Class is permanent. Coaching should be temporary.

There are many excellent coaches in the business world and a great deal of progress is made every day in coaching sessions. The stark truth is that many coaching relationships last far too long. It is my belief (and practice) that within 5 sessions, the issue at hand, the issue for which the coaching relationship was started, can be resolved.

I’ve built my beliefs and approaches over a period of twenty years of coaching, initially with mid-management and for the last ten years with senior executives in large, international businesses. As a senior exec in a global firm myself, I was assigned coaches myself, both as part of a ‘hi-pot’ scheme and an executive development programme. Most recently the Chairman of one of the largest firms in the world asked me to coach a group of around thirty developing European executives (I did say it was a big firm) with potential to take on very significant roles. My point is that I feel reasonably well qualified to have a opinion on the topic.

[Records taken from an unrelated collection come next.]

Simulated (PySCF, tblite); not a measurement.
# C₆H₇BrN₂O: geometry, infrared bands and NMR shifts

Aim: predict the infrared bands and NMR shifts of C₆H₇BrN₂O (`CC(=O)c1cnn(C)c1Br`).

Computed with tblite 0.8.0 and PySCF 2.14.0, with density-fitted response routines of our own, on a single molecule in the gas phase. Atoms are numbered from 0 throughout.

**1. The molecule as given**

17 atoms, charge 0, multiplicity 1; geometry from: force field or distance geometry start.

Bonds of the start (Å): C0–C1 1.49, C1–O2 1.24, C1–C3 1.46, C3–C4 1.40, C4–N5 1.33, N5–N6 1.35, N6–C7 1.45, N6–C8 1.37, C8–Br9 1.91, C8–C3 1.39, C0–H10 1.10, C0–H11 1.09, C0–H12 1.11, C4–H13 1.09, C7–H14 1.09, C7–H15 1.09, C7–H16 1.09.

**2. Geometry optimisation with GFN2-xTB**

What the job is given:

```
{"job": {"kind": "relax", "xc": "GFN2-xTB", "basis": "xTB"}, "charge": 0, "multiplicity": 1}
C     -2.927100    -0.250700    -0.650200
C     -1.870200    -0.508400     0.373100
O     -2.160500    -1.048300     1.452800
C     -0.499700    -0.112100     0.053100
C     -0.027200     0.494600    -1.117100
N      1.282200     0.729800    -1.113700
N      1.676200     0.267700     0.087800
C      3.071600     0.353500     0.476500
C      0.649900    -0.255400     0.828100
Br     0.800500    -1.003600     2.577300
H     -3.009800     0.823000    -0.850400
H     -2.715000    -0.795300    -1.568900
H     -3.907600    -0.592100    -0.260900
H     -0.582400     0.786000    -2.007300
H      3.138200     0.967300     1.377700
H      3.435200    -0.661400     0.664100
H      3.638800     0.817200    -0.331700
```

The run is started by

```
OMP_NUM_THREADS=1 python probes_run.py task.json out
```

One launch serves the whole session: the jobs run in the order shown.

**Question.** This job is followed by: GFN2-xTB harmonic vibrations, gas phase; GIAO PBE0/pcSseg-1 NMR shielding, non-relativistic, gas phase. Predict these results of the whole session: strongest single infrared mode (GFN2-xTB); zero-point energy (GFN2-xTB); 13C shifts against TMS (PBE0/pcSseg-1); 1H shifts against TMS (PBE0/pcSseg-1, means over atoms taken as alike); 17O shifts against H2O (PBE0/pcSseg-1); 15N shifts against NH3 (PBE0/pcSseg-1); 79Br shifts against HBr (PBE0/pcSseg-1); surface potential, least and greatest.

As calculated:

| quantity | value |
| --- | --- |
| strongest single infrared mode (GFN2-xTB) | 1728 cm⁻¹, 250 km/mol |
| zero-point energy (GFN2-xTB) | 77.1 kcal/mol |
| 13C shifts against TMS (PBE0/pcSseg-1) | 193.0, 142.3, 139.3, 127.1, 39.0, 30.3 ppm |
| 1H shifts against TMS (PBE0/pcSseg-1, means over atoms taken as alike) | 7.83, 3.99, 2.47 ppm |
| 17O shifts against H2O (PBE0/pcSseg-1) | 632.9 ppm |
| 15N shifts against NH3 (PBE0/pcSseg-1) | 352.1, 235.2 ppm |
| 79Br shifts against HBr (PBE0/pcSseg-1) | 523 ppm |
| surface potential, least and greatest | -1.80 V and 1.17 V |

During my experience both as the coach and the coached, I am convinced that executives can become significantly more productive even when using standard coaching techniques.

Executives typically have a broad range of expertise they already bring to bear within their role, this may include a deep industry or functional knowledge; the ability to notice patterns and meaning that are not apparent to more junior staff, and expertise in seeing applicable approaches to different contexts. Taking this type of expertise into account makes a big difference to the coaching process.

In many cases the facilitated coaching process can be utilised to quickly support the Executive in discovering the answers to some classic problems, namely fundamental assumption problems and linkage problems.

The Executive will often have a well-developed model of their world. However, they may either have a basic assumption that is holding them back or their understanding about how two parts of their model interact is incomplete.

Because their model of understanding already exists, once the Executive interacts with a different construct they can very quickly to re-organise their thinking and drive new behaviours.

 So why then, do I  recommend a maximum of just five sessions? Simple, because Executives are problem solvers. They are more than capable of putting new behaviours into practice after a short period of coaching. Continuing to use a coach to ‘watch over you’ isn’t a good return on investment and can
weaken your own ability to self-monitor and improve.


The key to coaching is to understand the problem, understand how the problem is being approached, discover and select from alternative solutions and then build processes for self-monitoring.

The remaining work is all about building new abilities into the ‘muscle’ – to integrate the new model into daily work life. This takes practice. When researchers talk about taking thousands of hours to become world class, they make an important distinction between learning what to do and then practicing how to do it.

The ‘how to do it’ piece is crucial. Go ahead and immerse your Executives in a short, sharp exposure to a coach, and then let them put what they’ve learnt into practice.

Remember, they are smart enough to get on with the job without a babysitter.